KL divergence for (Multivariate)Normal with diagonal covariance matrix

JakobHavtorn · January 18, 2020, 4:52pm

I use torch.distributions for variational inference and thus use torch.distributions.kl_divergence to compute analytical KL divergences. However, there is no registered KL divergence for normal distributions with diagonal covariance when they are defined by wrapping Normal with Independent. The code example below shows this in detail.

The KL divergence can be correctly computed if we use the MultivariateNormal class to instantiate the covariance matrix, but this is rather inefficient both in terms of memory and compute time when the covariance matrix is diagonal.

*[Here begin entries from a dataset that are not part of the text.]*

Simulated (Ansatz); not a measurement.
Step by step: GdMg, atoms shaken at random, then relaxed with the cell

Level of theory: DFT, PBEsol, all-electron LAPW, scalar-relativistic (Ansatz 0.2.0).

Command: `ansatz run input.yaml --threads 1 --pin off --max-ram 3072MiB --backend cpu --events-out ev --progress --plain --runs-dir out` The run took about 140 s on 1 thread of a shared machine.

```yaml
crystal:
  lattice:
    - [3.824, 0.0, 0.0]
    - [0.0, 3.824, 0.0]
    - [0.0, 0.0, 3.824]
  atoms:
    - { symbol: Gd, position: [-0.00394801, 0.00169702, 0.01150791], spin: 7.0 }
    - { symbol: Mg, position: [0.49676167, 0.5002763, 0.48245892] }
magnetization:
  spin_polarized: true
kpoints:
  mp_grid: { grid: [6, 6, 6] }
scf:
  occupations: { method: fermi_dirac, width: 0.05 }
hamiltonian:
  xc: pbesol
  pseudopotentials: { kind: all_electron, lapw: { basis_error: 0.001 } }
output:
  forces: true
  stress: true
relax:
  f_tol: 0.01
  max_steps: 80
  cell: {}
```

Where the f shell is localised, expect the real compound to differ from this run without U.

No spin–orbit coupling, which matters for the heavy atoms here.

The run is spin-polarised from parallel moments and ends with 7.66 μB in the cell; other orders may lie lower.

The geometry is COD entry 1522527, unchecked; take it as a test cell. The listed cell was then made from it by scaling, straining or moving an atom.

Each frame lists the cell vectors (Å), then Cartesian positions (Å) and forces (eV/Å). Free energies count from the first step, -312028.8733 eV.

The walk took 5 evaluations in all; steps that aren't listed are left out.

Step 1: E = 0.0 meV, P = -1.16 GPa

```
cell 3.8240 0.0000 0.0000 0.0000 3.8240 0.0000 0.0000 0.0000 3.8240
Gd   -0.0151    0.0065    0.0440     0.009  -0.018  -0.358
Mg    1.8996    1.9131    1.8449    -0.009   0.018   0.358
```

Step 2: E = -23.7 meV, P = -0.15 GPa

Is there any other way to go here or do I simply have to implement the analytical formula myself?

import torch
# Define diagonal normal with MultivariateNormal (to compute KL wrt.)
mu = torch.Tensor([0, 0])
scale1 = torch.Tensor([1, 1])
cov1 = torch.diag_embed(scale1)
diag_normal_mv1 = torch.distributions.MultivariateNormal(loc=mu, covariance_matrix=cov1)

# Define diagonal normal with Independent
scale2 = torch.Tensor([0.5, 1.5])
diag_normal = torch.distributions.Independent(torch.distributions.Normal(mu, scale2), 1)

# Define diagonal normal with MultivariateNormal
cov2 = torch.diag_embed(scale2**2)
diag_normal_mv2 = torch.distributions.MultivariateNormal(loc=mu, covariance_matrix=cov2)

torch.distributions.kl_divergence(diag_normal_mv1, diag_normal_mv2)  # > 0.9345
torch.distributions.kl_divergence(diag_normal_mv1, diag_normal)  # > NotImplementedError

hf_Morii · November 25, 2020, 2:15am

Hi, I have a problem that has been bothering me for a long time.
I wanna implement the JS divergence for (Multivariate)Normal with diagonal covariance matrix.
could you give me some advice? Thanks

zplizzi · November 10, 2021, 2:34pm

Did anyone figure out a solution to the original question here? Or are willing to share an implementation of the analytical formula?

InfT · November 20, 2021, 8:29pm

I’ve the same problem.